1.2              Headings and Table of Contents.  The inclusion in this Agreement of headings, subheadings and table of contents is for convenience of reference only and shall not affect the construction or interpretation of this Agreement.

1.3              Gender and Number.  In this Agreement, unless the context otherwise requires, words importing the singular include the plural and vice versa and words importing gender include all genders.

1.4              Currency.  In this Agreement, all amounts are stated and payable in Canadian currency, unless indicated otherwise.

1.5              Invalidity of Provisions.  Each of the provisions contained in this Agreement is distinct and severable and a declaration of invalidity or unenforceability of any such provision by a court of competent jurisdiction shall not affect the validity or enforceability of any other provision hereof.

1.6              Entire Agreement.  This Agreement constitutes the entire agreement between the parties pertaining to the subject matter of this Agreement.  There are no warranties, representations or agreements between the parties in connection with such subject matter except as specifically set forth or referred to in this Agreement.

1.7              Modification and Waiver.  This Agreement may not be modified unless agreed to in writing by both the Customer and the Developer.  No extension of any time limit granted by a party shall constitute an extension of any other time limit or any subsequent instance involving the same time limit.  No consent by a party to, nor waiver of, a breach by the other, whether express or implied, shall constitute a consent to or waiver of or excuse for any other different or subsequent breach, unless such waiver or consent is in writing and signed by the party claimed to have waived or consented.  Except as otherwise provided herein, no term or provision hereof shall be deemed waived and no breach excused.
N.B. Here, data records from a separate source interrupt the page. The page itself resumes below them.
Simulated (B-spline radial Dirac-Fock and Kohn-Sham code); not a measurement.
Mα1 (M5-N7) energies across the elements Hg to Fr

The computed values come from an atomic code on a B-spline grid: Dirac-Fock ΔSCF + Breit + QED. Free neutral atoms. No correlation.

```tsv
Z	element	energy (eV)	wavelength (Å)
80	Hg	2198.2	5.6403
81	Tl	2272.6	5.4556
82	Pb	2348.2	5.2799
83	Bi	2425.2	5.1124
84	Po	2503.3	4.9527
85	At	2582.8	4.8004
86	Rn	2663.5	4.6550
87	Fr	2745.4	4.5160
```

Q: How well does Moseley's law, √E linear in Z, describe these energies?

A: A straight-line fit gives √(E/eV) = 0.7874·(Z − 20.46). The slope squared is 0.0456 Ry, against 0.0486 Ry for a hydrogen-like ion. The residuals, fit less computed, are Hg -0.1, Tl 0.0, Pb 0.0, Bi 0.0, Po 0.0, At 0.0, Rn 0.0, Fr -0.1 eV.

1.8              Counterparts.  This Agreement may be signed in counterparts and each of such counterparts shall constitute an original document and such counterparts, when taken together, shall constitute one and the same instrument.

2.                 SERVICES

2.1              Website.  The Developer will design and/or develop the Customer’s Website in accordance with the specifications set out in the Order Form (the “Specifications”).

2.2              Installation.  If the Specifications provide that the Developer will install the Customer’s Website on a server owned or operated by a third party, then the Developer will install the Customer’s Website on such server, as described in the Specifications. We reserve the right to not install the Customer Materials on the server or alternatively remove or request the removal of Customer Materials from any third party server if payment is not received in accordance with section 5, as further discussed in section 10.2 (e). If the Specifications provide that the Developer will host the Customer’s Website on the Developer’s server, then the Developer will install the Customer’s Website on the Developer’s server, as described in the Specifications.  If not specified in this Agreement or in the Specifications that the Developer will install the Customer’s Website on the Customer’s server or on a third party server, the Customer shall be exclusively responsible for properly installing the Customer’s Website on a suitable internet web server.  If the Specifications provide that the Developer will install the Customer’s Website on a server owned or operated by a third party or by the Customer, then it will be the Customer’s responsibility to ensure that such server is compatible with the Customer’s Website and is functioning properly. The Developer cannot be responsible for any lack of functionality of the Customer’s Website resulting from compatibility issues with the Customer’s server or any third party server, or any changes in software or hardware on any server other than the Developer’s server.

2.3              Testing by Developer.  The Developer will test the Customer’s Website to ensure substantial compliance with the Specifications.  If the Specifications provide that the Developer will install the Customer’s Website on a server owned or operated by a third party, then the Developer will test the Customer’s Website on such server.  If the Specifications provide that the Customer will host the Customer’s Website on the Customer’s server, then the Developer will test the Customer’s Website on the Customer’s server.  If the Specifications do not provide that the Developer will provide installation services, then the Developer will test the Customer’s Website on the Developer’s server prior to release to the Customer.

2.4              Testing by Customer.  The Customer is responsible for conducting all acceptance and other testing that is identified in the Specifications as being the Customer’s responsibility.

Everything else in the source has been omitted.